Milwaukie's Monica Kendall proves herself the best in the U.S. and in the world
Milwaukie 55-year-old Monica Kendall continues to make a name for herself and for her country in track and field.
In mid-July Kendall was in Sacramento, Calif., competing in the 55- to 59-year-old division of the World Masters Athletic Championships.
And Kendall proved she still has her stuff, winning gold in the 55-59 women's shot put with an effort of 42-4-3/4, and finishing runner-up in the javelin with a throw of 123-8.
'I won [the shot put] on my last throw,' said Kendall. 'Second place was 42-2-3/4, by a woman from Moldavia [Maria Cotolupenco], which is a part of Russia.'
The 55-59 women's javelin was won by a 58-year-old woman from Long Beach, Calif. [Linda Cohn], whose winning effort was 127-7.
'My ruptured disc has been acting up and I can't hold the javelin like I would like to,' Kendall says.
The World Masters was truly a worldwide event. There were 21 participants in Kendall's age division and they came from all around the world. Denmark, Germany, New Zealand, Australia, Indonesia, India, Mexico, Armenia, Colombia, Dominican Republic, Romania, Great Britain, Russia and the U.S. were all represented.
So what does finishing No. 1 in head-to-head competition with the best in the world mean to Kendall?
'It's my first World Masters,' said Kendall. 'So it feels really good, just because a lot of times I didn't know how I really stood.
'With all of us competing at the same venue, under the same conditions and with the same judges doing the measuring, it means I really am right up there with the best in the world….
'It was fun meeting all those really neat people I had known about, but never met. It was a great experience. I would like to do it again….'
The high placings at the 2011 World Masters are not Kendall's first claim to fame.
Earlier this year she set a 55-59 American age-group record for the shot put, launching the iron ball 42-11-1/2 at a May 14 meet in Eugene. She shattered the old mark, which was 40-5, set by Joanne Grissom of Indiana in 1993.

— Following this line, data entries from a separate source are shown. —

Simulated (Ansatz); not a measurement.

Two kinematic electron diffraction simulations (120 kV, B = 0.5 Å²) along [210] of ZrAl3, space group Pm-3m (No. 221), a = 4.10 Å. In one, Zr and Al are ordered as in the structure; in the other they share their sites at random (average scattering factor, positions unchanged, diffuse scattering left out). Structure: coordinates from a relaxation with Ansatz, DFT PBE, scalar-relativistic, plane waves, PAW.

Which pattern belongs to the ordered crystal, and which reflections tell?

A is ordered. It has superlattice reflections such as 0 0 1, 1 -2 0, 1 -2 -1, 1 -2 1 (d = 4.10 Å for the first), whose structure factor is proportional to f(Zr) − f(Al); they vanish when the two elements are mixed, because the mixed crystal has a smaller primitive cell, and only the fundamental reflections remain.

And five years ago Kendall set American 50-54 age-group records in the women's shot put (48-1) and in the javelin (143-0). Those records still stand today.
'At the time we thought I had a world [age-group] record in the javelin, but a German women beat me by one centimeter,' Kendall says.
Kendall's success in track and field began in her youth. In 1974, while attending Beaverton High School, Kendall won state in the javelin with a throw of 139-11.
'At the time it was the second-best mark in the nation,' Kendall recalls.
Kendall went on to compete in track and field and volleyball at Portland State University and at San Diego State, advancing to national championships eight times between the two sports. She placed fifth in the nation in the javelin as a junior at Portland State.
After college, there was a long dry spell during which Kendall did not compete. It was when she had children and they became active in track and field in the late 90's that she learned about the U.S.T.F. masters program, and she decided to return to competition to see what she could do.
She traveled to Eugene to compete in the NIKE World Masters Games in 1998. Competing in the 40 to 44-year-old division, she placed first in the shot put and second in the javelin. And the competitive fire was rekindled.
In 2004 she set American masters records for the 45 to 49-year-old division in both the javelin (136-4) and shot put (42-1-1/2).
Kendall's accomplishments are all the more impressive, because she is basically self-taught.
'I've really never had much training,' she says. 'I'm a book-reader. I pretty much taught myself from reading books and from watching others to see what they were doing….
'And I met some key people at Portland State, like [Olympic gold medalist] Mac Wilkins. I still use some of what he taught me today.'
Kendall says of her future goals: 'I would like to break the American record in the javelin and shot put again.'
And she adds, 'I see athletes in their 80's and 90's still competing [at master's meets]. It's pretty inspiring. I would hope that I can continue to compete for a long, long time.'
If her body holds up, expect to hear a lot from Monica Kendall for years to come. She's a competitor, and she'll have a lot more time to train.
Kendall retired from 30 years of teaching physical education at Milwaukie's Riverside Elementary School at the end of the 2010-2011 school year, and one of her two children will be away at college for the first time this fall.
Kendall says that in preparation for the 2011 World Masters she was only able to lift weights once a week and throw once every two weeks, because of teaching school, family commitments and a nagging hamstring injury.
'Family will always come first for me,' Kendall says.